Prefix/Length Next Hop
18/8 171.69.245.10

(b)

Prefix/Length Interface MAC Address
18/8 if0 8:0:2b:e4:b:1:2

Table 1. Example Rows from (a) Routing and (b) Forwarding Tables.

Before getting into the details of routing, we need to remind ourselves of the key question we should be asking anytime we try to build a mechanism for the Internet: "Does this solution scale?" The answer for the algorithms and protocols described in this section is "not so much." They are designed for networks of fairly modest size—up to a few hundred nodes, in practice. However, the solutions we describe do serve as a building block for a hierarchical routing infrastructure that is used in the Internet today. Specifically, the protocols described in this section are collectively known as intradomain routing protocols, or interior gateway protocols (IGPs). To understand these terms, we need to define a routing domain. A good working definition is an internetwork in which all the routers are under the same administrative control (e.g., a single university campus, or the network of a single Internet Service Provider). The relevance of this definition will become apparent in the next chapter when we look at interdomain routing protocols. For now, the important thing to keep in mind is that we are considering the problem of routing in the context of small to midsized networks, not for a network the size of the Internet.

## Network as a Graph

Routing is, in essence, a problem of graph theory. Figure 1 shows a graph representing a network. The nodes of the graph, labeled A through F, may be hosts, switches, routers, or networks. For our initial discussion, we will focus on the case where the nodes are routers. The edges of the graph correspond to the network links. Each edge has an associated cost, which gives some indication of the desirability of sending traffic over that link. A discussion of how edge costs are assigned is given in a later section.

In the example networks (graphs) used throughout this chapter, we use undirected edges and assign each edge a single cost. This is actually a slight simplification. It is more accurate to make the edges directed, which typically means that there would be a pair of edges between each node—one flowing in each direction, and each with its own edge cost.

The basic problem of routing is to find the lowest-cost path between any two nodes, where the cost of a path equals the sum of the costs of all the edges that make up the path. For a simple network like the one in Figure 1, you could imagine just calculating all the shortest paths and loading them into some nonvolatile storage on each node. Such a static approach has several shortcomings:

• It does not deal with node or link failures.

• It does not consider the addition of new nodes or links.

• It implies that edge costs cannot change, even though we might reasonably wish to have link costs change over time (e.g., assigning high cost to a link that is heavily loaded).

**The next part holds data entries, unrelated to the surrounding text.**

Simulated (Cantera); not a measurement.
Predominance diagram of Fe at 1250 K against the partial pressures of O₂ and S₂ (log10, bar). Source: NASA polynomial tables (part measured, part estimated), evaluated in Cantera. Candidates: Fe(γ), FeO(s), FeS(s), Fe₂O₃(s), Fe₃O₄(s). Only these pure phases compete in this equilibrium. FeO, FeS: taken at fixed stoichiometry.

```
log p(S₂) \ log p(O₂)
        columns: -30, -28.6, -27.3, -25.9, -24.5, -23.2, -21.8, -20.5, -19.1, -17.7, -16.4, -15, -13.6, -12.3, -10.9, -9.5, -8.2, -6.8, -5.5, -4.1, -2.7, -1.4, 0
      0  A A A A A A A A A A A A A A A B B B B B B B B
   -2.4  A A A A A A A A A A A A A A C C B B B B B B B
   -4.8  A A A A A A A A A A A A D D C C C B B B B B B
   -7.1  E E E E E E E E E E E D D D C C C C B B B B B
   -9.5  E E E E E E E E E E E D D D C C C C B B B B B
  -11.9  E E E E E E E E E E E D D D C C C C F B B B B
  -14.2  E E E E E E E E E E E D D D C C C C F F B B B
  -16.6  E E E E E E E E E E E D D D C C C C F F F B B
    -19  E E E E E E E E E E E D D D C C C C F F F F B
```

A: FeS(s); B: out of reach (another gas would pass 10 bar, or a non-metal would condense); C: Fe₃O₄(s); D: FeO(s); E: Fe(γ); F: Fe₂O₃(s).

For these reasons, routing is achieved in most practical networks by running routing protocols among the nodes. These protocols provide a distributed, dynamic way to solve the problem of finding the lowest-cost path in the presence of link and node failures and changing edge costs. Note the word distributed in the previous sentence; it is difficult to make centralized solutions scalable, so all the widely used routing protocols use distributed algorithms.

The distributed nature of routing algorithms is one of the main reasons why this has been such a rich field of research and development—there are a lot of challenges in making distributed algorithms work well. For example, distributed algorithms raise the possibility that two routers will at one instant have different ideas about the shortest path to some destination. In fact, each one may think that the other one is closer to the destination and decide to send packets to the other one. Clearly, such packets will be stuck in a loop until the discrepancy between the two routers is resolved, and it would be good to resolve it as soon as possible. This is just one example of the type of problem routing protocols must address.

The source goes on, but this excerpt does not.